A London Provisioner's Chronicle, 1550–1563, by Henry Machyn

From Thomas Lant, Sequitur Celebritas (1588). STC (2nd ed.) 15224. Image from Early English Books Online published with permission of ProQuest Information and Learning Company and the British Library.

This site features a scholarly edition of the text of Henry Machyn's Chronicle:

A London provisioner's chronicle, 1550–1563, by Henry Machyn : manuscript, transcription, and modernization / Richard W. Bailey, Marilyn Miller, and Colette Moore.

When viewing the text found at the link above, select a date to open a portion of the Chronicle. Each entry contains a link to the manuscript image on which that entry begins (e.g., Folio 1r). When viewing a folio image, readers may wish to reduce or enlarge the image by using the "page size" feature at the top of the browser page.

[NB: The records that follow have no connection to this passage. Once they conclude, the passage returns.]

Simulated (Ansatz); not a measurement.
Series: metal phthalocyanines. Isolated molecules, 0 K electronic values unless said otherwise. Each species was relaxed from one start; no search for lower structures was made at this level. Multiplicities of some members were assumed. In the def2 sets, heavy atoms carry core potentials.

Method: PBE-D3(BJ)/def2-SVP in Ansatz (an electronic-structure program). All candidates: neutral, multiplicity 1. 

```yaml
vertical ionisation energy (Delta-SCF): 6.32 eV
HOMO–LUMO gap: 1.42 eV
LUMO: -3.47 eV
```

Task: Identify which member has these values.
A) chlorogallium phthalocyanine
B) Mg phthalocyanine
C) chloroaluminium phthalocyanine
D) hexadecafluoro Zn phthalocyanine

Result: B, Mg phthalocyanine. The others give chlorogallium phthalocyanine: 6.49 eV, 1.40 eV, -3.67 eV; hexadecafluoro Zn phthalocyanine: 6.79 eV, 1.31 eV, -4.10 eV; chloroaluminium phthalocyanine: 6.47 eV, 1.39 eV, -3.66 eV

  • Simple Search: Single word and phrase searches throughout the entire text.
  • Proximity Search: Find the co-occurrence of two or three words or phrases.
  • Boolean Search: Find combinations of two or three words in a given entry in the Chronicle.

The Chronicle was one of the treasures of the library of the antiquarian Robert Cotton, and it was stored in the same bookcase with the Beowulf manuscript. Its location was in the book press surmounted by a bust of the Roman emperor Vitellius, and it takes its shelf mark in the British Library from that location: Cotton Vitellius F.v. In the terrible fire that did so much damage to this library in the early eighteenth century, the 162 leaves of the diary were badly damaged and portions of the outside margins and the top of the text were charred or burned away. Fortunately extensive selections had been published by the historian John Strype who used the manuscript before the fire, and it is possible to supply many missing portions by consulting his historical works.

The burned pages of the Chronicle were jumbled in a box until the early nineteenth century when one of the librarians at the British Museum had them mounted on framing pieces of paper and sorted into order. In 1848, an antiquarian produced an edition, but even a century ago scholars pointed to its errors and questioned its value for scholarship. Our edition gives a complete inventory of material required by scholars and readers: images of the manuscript, a faithful transcript of those images, and a rendering in modern English of this fascinating document.